Wet and Mild Winter

Wet and Mild Winter

There’s been minimal need for rock salt and snow shovels this winter in Ohio. With temperatures hovering in the 40s — and even rocketing to 70 degrees in Columbus this month — the season is one of the most mild and wet in recent memory.

While most Ohioans cheer not having to scrape ice off their cars or shovel snow-covered sidewalks, it’s a different story for the state’s farmers, who could experience a variety of weather-related challenges.

For example, according to The Ohio State University Extension, perennial fruit crops survive cold winter temperatures by experiencing a hardening-off process in the fall that leads to dormancy. A period of cold temperatures, called the “chilling requirement,” is necessary for proper fruit-bud development and a productive bloom during the growing season. The chilling requirement is different for each fruit species and variants within the species. It remains to be seen how this winter’s milder temps will impact the state’s fruit crops.
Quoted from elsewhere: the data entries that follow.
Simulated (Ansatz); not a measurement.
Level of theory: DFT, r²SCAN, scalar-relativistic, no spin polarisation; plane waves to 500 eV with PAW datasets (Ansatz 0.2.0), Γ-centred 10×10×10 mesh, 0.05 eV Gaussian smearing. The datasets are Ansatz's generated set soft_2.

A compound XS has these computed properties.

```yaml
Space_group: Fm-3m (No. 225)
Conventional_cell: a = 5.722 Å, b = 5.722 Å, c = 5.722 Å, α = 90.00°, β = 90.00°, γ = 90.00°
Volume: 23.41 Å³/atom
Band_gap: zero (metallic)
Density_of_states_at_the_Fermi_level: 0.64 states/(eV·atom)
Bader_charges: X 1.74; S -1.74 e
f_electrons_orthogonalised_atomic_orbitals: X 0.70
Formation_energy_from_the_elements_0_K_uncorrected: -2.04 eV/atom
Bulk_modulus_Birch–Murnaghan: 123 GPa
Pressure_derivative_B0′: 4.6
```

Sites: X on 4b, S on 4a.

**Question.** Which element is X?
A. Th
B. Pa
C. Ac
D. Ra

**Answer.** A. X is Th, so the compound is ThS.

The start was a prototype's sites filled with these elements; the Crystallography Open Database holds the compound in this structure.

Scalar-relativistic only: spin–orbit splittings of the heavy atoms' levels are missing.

“It’s too soon to tell if there will be an affect or not on apples and peaches,” said Bill Dodd, president of the Ohio Fruit Growers Marketing Association in a recent Bucyrus Telegraph article. “It looks like the weather is expected to get back to ‘normal’ and if that happens, that’s a good thing. There’s no damage yet and the critical time is yet to come.”

The state’s wheat farmers are also being challenged by Mother Nature. There’s concern that 25 percent of the wheat crop might be damaged because of standing water in fields.

“Farmers make repairs via tillage,” said Steve Prochaska from the OSU Extension in the same Telegraph article. “They’ve not been able to do that. It is a major topic this winter as to what they are going to do this spring and to till mud is not an option.”

The situation is also causing concern among Ohio’s maple-syrup producers, who rely on above-freezing temps during the day and freezing temps at night to optimize sap production.

“Last year, we had perfect weather and a perfect season,” said Doug Fitch, a maple-syrup producer in Milton Township, in the Ashland Times-Gazette. “We could get bigger runs earlier if it gets cold, but we’re not getting those clear, frosty nights.”